Gas boiler installations

Did you know that current building regulations state that any replacement or new gas-fired boiler must be a condensing boiler? Older boilers convert as little as 60% of the fuel they use into heat which has a big impact on your heating bills and the environment.

We specialise in the installation of condensing boilers and renewable energy products from Worcester, using the latest technology available. Modern condensing boilers improve efficiency to over 90% which could save you a minimum of 30% per year on your home heating bills, which represents a big saving over the lifetime of your boiler

Depending on your heating and hot water demand there are different types of condensing boilers that are available and we will be happy to help you make the right choice for your home or business.

Types of heating systems:

Pumped Systems

Pumped systems are the most common though the sealed system is becoming more and more popular. The water is heated by the boiler and sent round the pipework by means of a pump. The water is then routed to the radiator circuit and / or the hot water cylinder by means of a motorised valve.

Gravity fed Systems

In older properties, gravity circulation is used to heat the hot water cylinder. This works on the principal that water expands when heated. The result is that it actually weighs less than cold water. This phenomenon is very handy as the cold heavier water sinks to the bottom of the system and causes the hot water to be pushed up.

The gravity system is pretty reliable as it doesn’t have a pump. It does however need larger 28mm pipes. For best results, the cylinder is installed upstairs above the boiler.

The same water recirculates round the system. There is a ‘feed and expansion’ cistern (usually in the loft) which keeps the system topped up when water is lost by evaporation or leakage. This same cistern is also used to cope with expansion of water from the system as it heats up.

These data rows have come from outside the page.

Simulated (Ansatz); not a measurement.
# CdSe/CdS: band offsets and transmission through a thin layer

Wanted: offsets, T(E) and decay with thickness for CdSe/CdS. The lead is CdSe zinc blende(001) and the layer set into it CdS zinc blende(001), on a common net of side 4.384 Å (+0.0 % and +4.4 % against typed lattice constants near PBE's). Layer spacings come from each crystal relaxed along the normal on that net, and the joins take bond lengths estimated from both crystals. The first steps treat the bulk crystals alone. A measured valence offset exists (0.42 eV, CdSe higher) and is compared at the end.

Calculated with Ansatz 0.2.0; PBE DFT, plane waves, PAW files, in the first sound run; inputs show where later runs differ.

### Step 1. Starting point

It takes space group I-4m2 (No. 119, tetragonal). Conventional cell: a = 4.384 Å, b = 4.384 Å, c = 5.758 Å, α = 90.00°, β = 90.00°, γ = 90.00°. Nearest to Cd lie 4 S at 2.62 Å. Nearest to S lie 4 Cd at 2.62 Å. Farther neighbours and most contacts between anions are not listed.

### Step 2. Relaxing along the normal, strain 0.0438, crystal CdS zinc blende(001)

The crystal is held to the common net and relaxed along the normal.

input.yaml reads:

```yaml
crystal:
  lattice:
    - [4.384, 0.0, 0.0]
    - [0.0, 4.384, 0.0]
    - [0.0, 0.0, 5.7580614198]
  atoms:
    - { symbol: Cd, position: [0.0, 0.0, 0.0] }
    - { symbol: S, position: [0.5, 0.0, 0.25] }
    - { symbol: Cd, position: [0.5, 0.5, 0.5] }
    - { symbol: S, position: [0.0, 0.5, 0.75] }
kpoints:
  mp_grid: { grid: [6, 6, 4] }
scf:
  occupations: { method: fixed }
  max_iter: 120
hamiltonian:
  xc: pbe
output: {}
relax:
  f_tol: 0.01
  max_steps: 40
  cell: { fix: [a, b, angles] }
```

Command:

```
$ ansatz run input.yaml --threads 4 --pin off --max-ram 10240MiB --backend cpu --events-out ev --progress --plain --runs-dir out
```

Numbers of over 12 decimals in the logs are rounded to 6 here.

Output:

Above the cistern you’ll see a pipe which hangs over it. This is called the vent pipe and acts as a safety measure so that excess pressure can be relieved.

Sealed Systems

These are gaining in popularity now for a number of reasons. As the name implies, the system is closed and has no feed and expansion cistern. It is most common for the boiler to be a combination type rather than connected individual components. These are very efficient and have the added advantage of saving space.

A pressure vessel copes with expansion and contraction of the water. In addition there is a safety valve to relieve excess pressure instead of a vent pipe.

On the upside, these systems run at a generally higher temperature than other types and therefore radiators can be a little smaller. These systems suffer less from corrosion. The other major advantage is that not only is less pipework needed, but also no space is required in the loft for a feed and expansion cistern.

On the downside, because the system runs under pressure, the installation requires higher quality fittings to ensure leaks do not occur. Also, since the system is not automatically topped up, in addition to the thermostat, the boiler must have a safety cut out to prevent over heating in the event of water loss.

You should also consider guarding against the very hot radiators, particularly if you have young children.